Last night was ‘gay night’ the whole world over. What; you didn’t know? Shameful. There was a choice. You could go and buy Morrissey’s autobiography which came out yesterday and learn all about the whining Mancunian’s sordid little life, all written in an horrendously nasal, adenoidy and northern way, or you could go and see Blue is the Warmest Colour at the Curzon Mayfair.

People often say about a movie; ‘its not as good as the book’, though normally, granted, that’ll be the book about the film, not about something other. Well watching a 3 hour long French movie, with subtitles (for those of ‘you’ insufficient in that beautiful language that you need them), you get both. Its long enough that you could read the bloody book, but movie enough that you’re actually doing both at once. Perfect.

Yet 3 hours. That’s a long film. That’s nearly half of Seven Samurai. Without any swords (literal or euphemistic, as it ‘appens). You really need to be a serious art-house junky or an up-market pervert. And I’m not prepared to be ‘labelled’ by you.

I’d like to state from the start that if I was a French woman I would definitely be a lesbian. French men (other than David Ginola; Spurs and L’Oriel’s finest) are a waste of time and space and are all Gallic and smelly. Whereas French women are divine. All of them.

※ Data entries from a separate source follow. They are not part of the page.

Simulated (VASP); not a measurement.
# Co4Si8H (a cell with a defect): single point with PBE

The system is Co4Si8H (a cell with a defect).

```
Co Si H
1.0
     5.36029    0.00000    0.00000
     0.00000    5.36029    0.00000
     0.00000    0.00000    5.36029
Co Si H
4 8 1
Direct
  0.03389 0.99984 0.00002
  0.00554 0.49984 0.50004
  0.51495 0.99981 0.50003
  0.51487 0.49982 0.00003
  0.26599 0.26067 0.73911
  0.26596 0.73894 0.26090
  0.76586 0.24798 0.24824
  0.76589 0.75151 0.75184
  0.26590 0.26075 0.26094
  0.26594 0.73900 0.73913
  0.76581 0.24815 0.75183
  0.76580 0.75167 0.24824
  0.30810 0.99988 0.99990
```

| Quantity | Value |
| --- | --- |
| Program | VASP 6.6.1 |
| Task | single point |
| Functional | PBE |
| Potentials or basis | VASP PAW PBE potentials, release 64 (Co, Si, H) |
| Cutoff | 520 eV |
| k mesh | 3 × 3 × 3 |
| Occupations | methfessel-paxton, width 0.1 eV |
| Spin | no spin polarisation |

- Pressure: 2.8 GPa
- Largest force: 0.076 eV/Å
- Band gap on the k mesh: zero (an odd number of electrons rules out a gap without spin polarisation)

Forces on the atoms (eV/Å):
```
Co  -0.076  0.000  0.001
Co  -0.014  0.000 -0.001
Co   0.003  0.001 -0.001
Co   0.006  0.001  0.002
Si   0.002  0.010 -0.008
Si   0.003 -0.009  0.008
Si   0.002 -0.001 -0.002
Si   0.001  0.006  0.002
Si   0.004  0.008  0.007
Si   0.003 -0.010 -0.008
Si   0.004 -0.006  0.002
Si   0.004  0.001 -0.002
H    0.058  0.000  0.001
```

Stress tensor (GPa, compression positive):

The film is a love story. A very long and very loving story about a young girl unsure of her sexuality, thus confused, sad and, fortunately for us, prepared to experiment to find her true place in the world. Which was, for quite a long time, between the thighs of another young girl. I would say ‘both are totally babelicious’ but that trivialises it and might detract from the point of the film. It certainly did whilst watching it.

The film became famous because the actresses bemoaned the director for having them spend whole days on set naked, and for sex scenes which, if I’m honest (something I try never to be) transcend ‘plot’ and merge into ‘pornography’. As if that’s some sort of problem. The scenes are so long and so realistic you can actually smell the Gouloises. They don’t need subtitles for the sex scenes because there’s so much flesh on the screen they’d look like tattoos. Its filmed big. And close.

But they don’t show porn at fancy little independent cinemas filled with middle-class film buffs. So you’re safe.

And the movie is emotional. Really emotional. If the eskimos have 50 words for ‘snow’, the French must have 900 expressions for ‘emotion’. We Brits don’t, we have a nice cuppa tea instead. But them Frenchies, wow, do they emote? And in France snot is apparently a significant by-product of emotion.

The film is fantastic. Sadly no guns are involved, no shoot-ups or car chases and very few zombies. But it is very classy, very French, wonderfully elegant and powerfully watchable. Three hours goes by in… in… well, in about 3 hours. But a fantastically gripping 3 hours. The finest accolade for any movie is if Mel stays awake. And she did. Unlike in Pulp Fiction and so many others.

The film is released soon, last night was a London Film Festival gig. But it won’t be shown on Screen 1 of the local multiplex. If you live north of Stanmore it won’t be shown at all. They’ll ban it in Yorkshire altogether.

Its brilliant. And very naughty. And I’m not prepared to say which is more important.

 

Happy Friday, may your sexuality be assured and your thighs soft yet firm.